The U.S. Securities and Exchange Commission, SEC, has published a press release to announce the re-opening of the comment period on its consultation concerning the management and disclosure of cyber security risks and incidents of investment funds and their managers (advisers).
To recall, in its corresponding consultation the Commission sought to enhance the awareness of and the management of cyber security risks and to ensure that investors are adequately informed of any such risk and incidents. Therefore, the SEC proposed to implement some new rules under the Investment Advisers Act of 1940 and the Investment Company Act of 1940 pertaining to the following – as mainly cited from our original publication in EventID 14450:
(1) Cyber security Risk Management Rules: The Commission proposed to introduce new rules to require both fund management companies and fund advisers (managers) to develop, maintain, and regularly review cyber security policies and procedures. The policies and procedures would thereby have to cover issues such as a fund’s and adviser’s own information systems, systems of third parties, user access, behavioral standards for those using the IT-systems, policies on information and data protection, recovery plans, and many others.
(2) Cyber security Incident Reporting: The SEC proposed to require fund advisers to report „significant“ security incidents on new Form ADV-C. The form would be confidential and would require information on the incident itself (date and time of occurrence, nature of the incident, systems involved, etc.), possible effects and outcomes of the incident, steps that have been taken to mitigate the effects, an indication as to whether or not investors or law enforcement agencies have been informed, and many others.
(3) Cyber security Disclosures: The Commission proposed to require fund management companies and their advisers to disclose in fund prospectuses and related marketing material all „significant“ incidents that have occurred in the past two years. The disclosures would have to include the following
    the name of the affected firm; „when the incident was discovered and whether it is ongoing; whether any data was stolen, altered, or accessed or used for any other unauthorized purpose; the effect of the incident on the Fund’s operations; and whether the Fund or service provider has remediated or is currently remediating the incident.“
The disclosures would have to be made in a structured data format. To make these disclosures, the SEC proposed to amend the current forms N-1A, Form N-2, Form N-3, Form N-4, Form N-6, Form N-8B-2, and Form S-6 and – pertaining to fund advisers – Form ADV Part 2A accordingly.

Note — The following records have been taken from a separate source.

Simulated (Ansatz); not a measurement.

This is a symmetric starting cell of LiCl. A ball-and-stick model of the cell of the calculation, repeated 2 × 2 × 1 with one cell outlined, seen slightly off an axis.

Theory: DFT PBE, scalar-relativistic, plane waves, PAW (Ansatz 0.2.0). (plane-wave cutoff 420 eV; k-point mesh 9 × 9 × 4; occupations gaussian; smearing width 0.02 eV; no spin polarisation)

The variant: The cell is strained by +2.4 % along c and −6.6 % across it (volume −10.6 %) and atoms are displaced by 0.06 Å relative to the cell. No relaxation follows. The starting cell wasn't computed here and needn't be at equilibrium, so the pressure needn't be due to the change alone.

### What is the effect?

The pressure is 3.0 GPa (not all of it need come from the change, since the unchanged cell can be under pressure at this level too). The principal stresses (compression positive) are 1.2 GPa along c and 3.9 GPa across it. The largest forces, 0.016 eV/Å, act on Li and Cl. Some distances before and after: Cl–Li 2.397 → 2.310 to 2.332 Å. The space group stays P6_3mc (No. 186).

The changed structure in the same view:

(4) Recordkeeping: The Commission proposed to amend existing rules under the Acts to require both advisers and fund management companies to maintain records of „significant“ cyber security incidents for a minimum of five years, whereby during the first two years, the documents would have to be available at an easily accessible place. The recordkeeping would entail copies of all information regarding „significant“ incidents, ranging from the forms filed with the SEC, to documentation on the policies and procedures, to the protocols of the annual reviews.
As the above summary only briefly describes the proposed changes, please review the original document for more detailed, comprehensive information.